Iran parliament to question Ahmadinejad over financial fraud scandal
At least 73 lawmakers sign petition to question Iranian President, just above one-quarter of the 290 members required by Iran's constitution.
Iran's parliament is set to summon President Mahmoud Ahmadinejad for questioning over an economic scandal and his polices after the required number of lawmakers signed a petition Sunday, the latest salvo in a long battle between the president and his rivals.
Ahmadinejad would be the first president to be hauled before the Iranian parliament, a serious blow to his standing in a the conflict involving the president, lawmakers and Iran's powerful clerics.
At least 73 lawmakers signed the petition to question Ahmadinejad, just above one-quarter of the 290 members required by Iran's constitution to call in a president.
Earlier the parliament found Ahmadinejad's economics minister guilty in relation to a $2.6 million fraud case, considered the largest in Iran's history.
This is just one of several economic misconduct cases that target Ahmadinejad allies, evidence that his political struggles are a factor. Ahmadinejad has been wrestling with the parliament and the clergy over in the run-up to parliamentary elections in March and a presidential election in 2013.
Ahmadinejad has come under increasing attacks in recent months from the same hard-liners who brought him to power.
Dozens of Ahmadinejad's political backers have been arrested or hounded out of the public eye by hard-line forces in recent months. His protege and top aide, Esfandiar Rahim Mashaei, has been effectively blackballed from his goal of succeeding Ahmadinejad in 2013 elections by a series of reputation-killing accusations.

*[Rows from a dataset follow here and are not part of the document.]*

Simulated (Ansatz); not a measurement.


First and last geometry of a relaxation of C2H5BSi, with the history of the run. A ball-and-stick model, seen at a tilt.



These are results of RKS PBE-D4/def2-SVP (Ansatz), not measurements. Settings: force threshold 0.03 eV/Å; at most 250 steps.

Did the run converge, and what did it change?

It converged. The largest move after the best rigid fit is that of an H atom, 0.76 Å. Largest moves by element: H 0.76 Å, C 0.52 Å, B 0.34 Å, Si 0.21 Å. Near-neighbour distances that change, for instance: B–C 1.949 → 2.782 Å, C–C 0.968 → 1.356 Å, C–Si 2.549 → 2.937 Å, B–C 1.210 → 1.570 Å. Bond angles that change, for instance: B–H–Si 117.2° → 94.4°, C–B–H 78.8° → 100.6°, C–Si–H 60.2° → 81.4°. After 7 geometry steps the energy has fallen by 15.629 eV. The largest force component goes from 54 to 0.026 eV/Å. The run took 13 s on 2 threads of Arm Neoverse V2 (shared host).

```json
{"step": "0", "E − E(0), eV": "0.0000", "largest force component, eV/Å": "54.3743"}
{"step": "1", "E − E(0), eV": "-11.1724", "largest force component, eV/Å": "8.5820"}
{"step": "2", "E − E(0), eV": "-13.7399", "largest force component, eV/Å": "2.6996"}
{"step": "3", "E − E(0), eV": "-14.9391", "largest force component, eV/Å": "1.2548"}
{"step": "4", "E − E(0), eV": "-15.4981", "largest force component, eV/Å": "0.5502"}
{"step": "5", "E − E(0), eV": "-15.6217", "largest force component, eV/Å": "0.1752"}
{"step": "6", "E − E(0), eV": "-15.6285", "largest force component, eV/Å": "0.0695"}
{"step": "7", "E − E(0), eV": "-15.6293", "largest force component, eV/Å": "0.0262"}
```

They include leading a "deviant current" that seeks to challenge the system of theocratic rule, and alleged links to the $2.6 billion bank fraud.
The questioning, should it happen, would be a serious blow to Ahmadinejad, who has already been weakened after he publicly challenged Khamenei in April over the choice of intelligence minister.
The $2.6 billion fraud case involving top government officials has reinvigorated efforts by lawmakers to seriously bring Ahmadinejad before the house.
"The petition to question the president has reached the minimum of signatures required. It was handed over to the presiding council," lawmaker Hossein Sobhaninia said.
The parliament's presiding council acknowledged receiving the petition Sunday, clearing the way to bring the president before the house.
At a session of parliament broadcast live on state radio Sunday, a report was read saying that a parliamentary investigation has found top government officials guilty in the case, described as the nation's biggest financial scam.
Economy Minister Shamsoddin Hosseini is set to be impeached Tuesday over the case.
Sobhaninia, a member of the presiding council, said a special parliamentary committee will question a representative of the president before Ahmadinejad himself is summoned before the house.
Dozens of Iranian lawmakers signed a similar petition last year, but later, several lawmakers withdrew their signatures, killing the move.
Ali Motahari, a conservative lawmaker behind the petition, resigned earlier this month to protest the parliament's failure to summon Ahmadinejad for questioning. He charged that he could no longer protect the rights of the people who elected him to parliament.
On Sunday, Motahari said he will withdraw his resignation if the president is actually questioned.
The $2.6 billion fraud case involved the use of forged documents to obtain credit from at least two Iranian state banks to purchase state-owned companies.
Iranian businessman Mahafarid Amir Khosravi, also known as Amir Mansour
Aria, has been accused of masterminding the scam, a scandal that broke in
A long report on parliament's investigation found Hosseini, the economy minister, his deputies and managers of the Central Bank of Iran as well as managers of the banks involved in the fraud case guilty of failing to take action despite having knowledge of the offenses.